During the 40th Anniversary Commemoration Event for Apollo 17, moonwalker and NASA retired astronaut and geologist Harrison Schmitt said “one of the most significant contributions of the Apollo Missions was confirming the presence of Helium-3 on the moon.”

Helium-3 (He-3) is a light, non-radioactive isotope of helium with two protons and one neutron. Its presence is rare on Earth, it is sought after for use in nuclear fusion research, and it is abundant in the moon’s soil by at least 13 parts per billion (ppb) by weight.

In 2007, shortly after Russia claimed a vast portion of the Arctic sea floor, accelerating an international race for the natural resources as global warming opens polar access, China announced plans to map “every inch” of the surface of the Moon and exploit the vast quantities of Helium-3 thought to lie buried in lunar rocks as part of its ambitious space-exploration program.

Ouyang Ziyuan, head of the first phase of lunar exploration, was quoted on government-sanctioned news site ChinaNews.com describing plans to collect three dimensional images of the Moon for future mining of Helium 3: “There are altogether 15 tons of helium-3 on Earth, while on the Moon, the total amount of Helium-3 can reach one to five million tons.”

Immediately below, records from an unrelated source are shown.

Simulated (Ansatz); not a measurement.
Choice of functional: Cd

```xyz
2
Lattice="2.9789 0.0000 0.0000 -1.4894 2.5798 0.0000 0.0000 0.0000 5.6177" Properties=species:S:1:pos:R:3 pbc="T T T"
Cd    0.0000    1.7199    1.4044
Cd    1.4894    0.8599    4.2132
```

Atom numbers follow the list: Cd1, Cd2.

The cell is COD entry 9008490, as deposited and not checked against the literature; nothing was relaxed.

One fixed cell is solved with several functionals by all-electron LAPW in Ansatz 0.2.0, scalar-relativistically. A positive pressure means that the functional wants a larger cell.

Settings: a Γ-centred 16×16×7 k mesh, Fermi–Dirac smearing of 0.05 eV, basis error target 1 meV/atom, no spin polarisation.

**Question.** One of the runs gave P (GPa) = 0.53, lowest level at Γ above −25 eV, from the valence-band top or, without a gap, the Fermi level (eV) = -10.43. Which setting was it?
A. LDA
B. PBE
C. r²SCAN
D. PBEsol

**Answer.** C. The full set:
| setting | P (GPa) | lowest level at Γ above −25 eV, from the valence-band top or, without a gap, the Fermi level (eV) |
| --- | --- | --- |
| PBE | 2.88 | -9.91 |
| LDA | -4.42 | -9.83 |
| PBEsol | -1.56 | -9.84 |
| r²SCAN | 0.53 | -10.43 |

“Helium-3 is considered as a long-term, stable, safe, clean and cheap material for human beings to get nuclear energy through controllable nuclear fusion experiments,” Ziyuan added. “If we human beings can finally use such energy material to generate electricity, then China might need 10 tons of helium-3 every year and in the world, about 100 tons of helium-3 will be needed every year.”

Helium 3 fusion energy – classic Buck Rogers propulsion system- may be the key to future space exploration and settlement, requiring less radioactive shielding, lightening the load. Scientists estimate there are about one million tons of helium 3 on the moon, enough to power the world for thousands of years. The equivalent of a single space shuttle load or roughly 25 tons could supply the entire United States’ energy needs for a year.

Thermonuclear reactors capable of processing Helium-3 would have to be built, along with major transport system to get various equipment to the Moon to process huge amounts of lunar soil and get the minerals back to Earth. The harvesting of Helium-3 on the could start by 2025. Our lunar mining could be but a jumping off point for Helium 3 extraction from the atmospheres of our Solar System gas giants, Saturn and Jupiter.

UN Treaties in place state that the moon and its minerals are the common heritage of mankind, so the quest to use Helium-3 as an energy source would likely demand joint international co-operation. Hopefully, exploitation of the moon’s resources will be viewed as a solution for thw world, rather than an out-moded nation-state solution.